Maja Ruznic (b. 1983, Bosnia & Herzegovina) lives and works in Los Angeles, California. She graduated with a BFA from the University of California, Berkeley in 2005 and an MFA from the California College of Arts, San Francisco in 2009. Solo exhibitions include; ‘The Wailing Sisters’, CES Gallery, Los Angeles, 2016; ‘Soil as Witness’, Jack Fischer Gallery, San Francisco, 2016; and ‘Untitled’, Candyland, Stockholm, Sweden. Two person exhibitions include; ‘The Boogeyman is Here’ with Luz Maria Sanchez, She Works Flexible, Houston Texas, 2015; and ‘Lonely Hunters’ with Ranee Henderson, Eastside International, Los Angeles, 2015. Group exhibitions include; ‘By the River’, ACME, Los Angeles, 2017; ‘With Liberty and Justice for Some’, Walter Maciel Gallery, Los Angeles, 2017; ‘Phantom Limb’, Shulamit Nazarian Gallery, Los Angeles, 2016; and ‘Angels With Dirty Faces’, Galerie Ernst Hilger, Vienna, Austria, 2015.

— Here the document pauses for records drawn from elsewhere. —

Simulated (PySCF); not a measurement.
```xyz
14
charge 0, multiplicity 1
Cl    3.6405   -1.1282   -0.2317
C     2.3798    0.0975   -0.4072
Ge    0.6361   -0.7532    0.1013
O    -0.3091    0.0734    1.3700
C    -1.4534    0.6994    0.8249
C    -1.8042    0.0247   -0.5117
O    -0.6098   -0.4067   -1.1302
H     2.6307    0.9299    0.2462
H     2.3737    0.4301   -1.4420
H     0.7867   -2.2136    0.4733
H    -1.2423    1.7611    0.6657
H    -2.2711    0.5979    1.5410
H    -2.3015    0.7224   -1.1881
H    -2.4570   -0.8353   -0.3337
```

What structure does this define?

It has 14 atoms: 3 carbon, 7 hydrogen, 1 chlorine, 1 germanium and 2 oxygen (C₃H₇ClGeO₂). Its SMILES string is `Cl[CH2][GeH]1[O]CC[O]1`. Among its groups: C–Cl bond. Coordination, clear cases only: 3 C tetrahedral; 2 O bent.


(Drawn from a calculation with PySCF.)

Kristy Luck (b. 1985, Los Angeles, California) lives and works in LA. She graduated in 2010 with a BFA in Printmaking from Rockford University, Rockford, and in 2014 with a MFA in Painting from The School of the Art Institute of Chicago. She has had a solo exhibition with Eastside International (ESXLA), Los Angeles, California. Group exhibitions include; ‘Ocotillo’, Stella Elkins Gallery, Philadelphia, PA, 2017; ‘Women on the Fence’, Mothership, Desert Hot Springs, CA, 2016; ‘Velvet Ropes’, GIFC Worldwide, Brooklyn, NY, 2016; and ‘Got it for Cheap’, a show rotating between Copenhagen, Stockholm, Paris and London, curated by Charlie Roberts, 2016. She has taught at the School of the Art Institute of Chicago between 2013 and 2016.
Holly Mills (b. 1990, London, UK) lives and works in London. She graduated from Camberwell College of Arts with a BA in Illustration in 2012, the same year she won the V&A student illustrator of the year award. Selected exhibitions include; T’he Jungle Book Club’, Book Club, London, 2015; ‘Secret 7”’ and ‘Pick Me Up’, Somerset House, London, 2015; ‘Cluster Puck’, Print Space, London; and ‘V&A Illustration Awards’, Victoria & Albert Museum, London, 2012.